Energy

California’s Cap-and-Trade Program Gets Boost From Sold-Out Auction

California’s cap-and-trade program received a positive jolt this week when current emissions allowances sold out for a second consecutive quarter for the first time since November 2015 and at a record-high price.

Proponents have hailed the results of the auction — the first since last month’s extension of the program through 2030 — as proof of the emissions-trading market’s sustainability.

“Unstable results in previous auctions raised questions about program performance, but this auction is the second in a string of sold-out auctions through at least 2020,” Chris Busch, research director for the San Francisco-based think tank Energy Innovation, said in a statement Tuesday.

In the state’s third-quarter auction held Aug. 15, allowances sold out for both the current compliance period and the future 2020 period. The auction, whose results were announced Tuesday, will add about $640 million to the almost $5 billion in California’s Greenhouse Gas Reduction Fund, which was established in 2012.

Settlement prices rose to a record $14.75 per current allowance, from $13.80 during the second-quarter auction, and to an all-time high of $14.55 for advanced allowances, from $13.53. Those figures mark the biggest increase in settlement prices in the past three years.

The most recent auction is first time since November 2015 that advance allowances have sold out. Each of this year’s three quarterly auctions offered 9.7 million future allowances for 2020, with 7 percent purchased in February and 20 percent purchased in May.

The upswing in demand for allowances and the amount of revenue raised are important to California’s regulation of carbon and to other states and municipalities that are looking to link their cap-and-trade markets with the Golden State. California’s last 12 quarterly auctions have been held jointly with Quebec.

The proponents of the program, which is generally backed by businesses in the state, say the recent results suggest future auctions will continue to sell out, but opponents maintain that the program is too costly for industry. At the same time, some environmentalists argue that more companies could use allowances to delay efforts to ramp up the emission reductions that are needed to meet the state’s stricter 2030 goals, according to Busch.

A report published last week by the public policy think tank Next 10 said that California is already on its way to achieving its 2030 goals and is not hurting industry by pushing for those carbon benchmarks. The group said that while reducing its carbon intensity, the state has become the most energy-productive major economy in the world and continues to generate economic growth while cutting carbon emissions.

“The extension of this program does provide critical certainty that will allow other carbon markets in the future to link with California,” Noel Perry, founder of San Francisco-based Next 10, said in an interview Monday.

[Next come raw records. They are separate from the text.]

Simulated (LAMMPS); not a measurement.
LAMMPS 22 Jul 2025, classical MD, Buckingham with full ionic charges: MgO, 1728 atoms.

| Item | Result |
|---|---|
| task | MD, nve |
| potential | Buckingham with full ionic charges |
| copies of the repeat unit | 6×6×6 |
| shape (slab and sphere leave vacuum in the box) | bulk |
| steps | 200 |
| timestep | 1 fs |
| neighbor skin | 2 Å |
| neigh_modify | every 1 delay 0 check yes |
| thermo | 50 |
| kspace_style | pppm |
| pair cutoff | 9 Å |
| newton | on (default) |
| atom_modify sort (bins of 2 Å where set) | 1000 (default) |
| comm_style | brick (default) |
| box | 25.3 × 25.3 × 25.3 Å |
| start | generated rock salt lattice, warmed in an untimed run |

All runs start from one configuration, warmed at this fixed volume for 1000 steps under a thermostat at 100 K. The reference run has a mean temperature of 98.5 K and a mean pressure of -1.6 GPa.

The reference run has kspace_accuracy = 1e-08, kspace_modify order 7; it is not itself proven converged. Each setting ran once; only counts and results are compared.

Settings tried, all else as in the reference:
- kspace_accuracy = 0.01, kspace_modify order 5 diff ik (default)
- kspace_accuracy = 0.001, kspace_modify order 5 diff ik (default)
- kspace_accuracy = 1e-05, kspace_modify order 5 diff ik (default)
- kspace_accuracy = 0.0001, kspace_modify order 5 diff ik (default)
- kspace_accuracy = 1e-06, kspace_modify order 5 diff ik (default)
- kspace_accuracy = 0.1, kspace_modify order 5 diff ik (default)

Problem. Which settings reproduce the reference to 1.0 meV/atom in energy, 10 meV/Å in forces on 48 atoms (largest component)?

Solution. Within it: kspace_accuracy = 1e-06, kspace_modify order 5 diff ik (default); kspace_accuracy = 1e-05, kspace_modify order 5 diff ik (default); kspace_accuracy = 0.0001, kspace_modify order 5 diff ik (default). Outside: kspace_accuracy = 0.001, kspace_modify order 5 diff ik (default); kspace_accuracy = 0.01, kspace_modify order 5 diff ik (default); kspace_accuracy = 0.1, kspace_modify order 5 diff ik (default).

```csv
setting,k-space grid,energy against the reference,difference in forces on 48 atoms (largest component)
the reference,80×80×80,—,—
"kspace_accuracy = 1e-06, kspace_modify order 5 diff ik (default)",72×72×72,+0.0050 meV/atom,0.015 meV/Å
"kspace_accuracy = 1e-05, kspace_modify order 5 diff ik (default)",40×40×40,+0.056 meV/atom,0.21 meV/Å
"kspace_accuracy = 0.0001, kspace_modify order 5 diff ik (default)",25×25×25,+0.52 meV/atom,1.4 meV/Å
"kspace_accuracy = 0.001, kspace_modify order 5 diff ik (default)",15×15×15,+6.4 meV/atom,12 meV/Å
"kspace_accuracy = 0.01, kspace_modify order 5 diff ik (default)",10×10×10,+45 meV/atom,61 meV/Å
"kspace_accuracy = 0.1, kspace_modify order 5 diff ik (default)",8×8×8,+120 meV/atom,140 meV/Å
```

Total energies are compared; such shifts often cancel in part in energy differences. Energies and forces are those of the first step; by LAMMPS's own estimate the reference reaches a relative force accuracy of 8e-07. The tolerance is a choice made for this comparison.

The only states with their own carbon trading program, according to the U.S. Environmental Protection Agency, are members of the Regional Greenhouse Gas Initiative: Connecticut, Delaware, Maine, Massachusetts, Maryland, New Hampshire, New York, Rhode Island and Vermont. Other states regulate carbon according to the EPA’s Clean Power Plan, which is currently stayed by court order.

Busch suggested that the strong auction results and the bipartisan and industry support in California for the cap-and-trade program could encourage other states that already have strong renewable energy sectors to establish a similar market.

Texas, which generates the largest amount of wind power in the United States and is a leading state in renewable energy production, has three cap-and-trade programs offering credit for temporary emission reductions for nitrogen oxides, sulfur dioxides and other compounds that threaten public health in high concentrations. However, the Texas Commission on Environmental Quality does not have a carbon trading program and does not regulate carbon emissions beyond the EPA’s Clean Power Plan, commission spokesman Andrew Keese said in a Tuesday interview.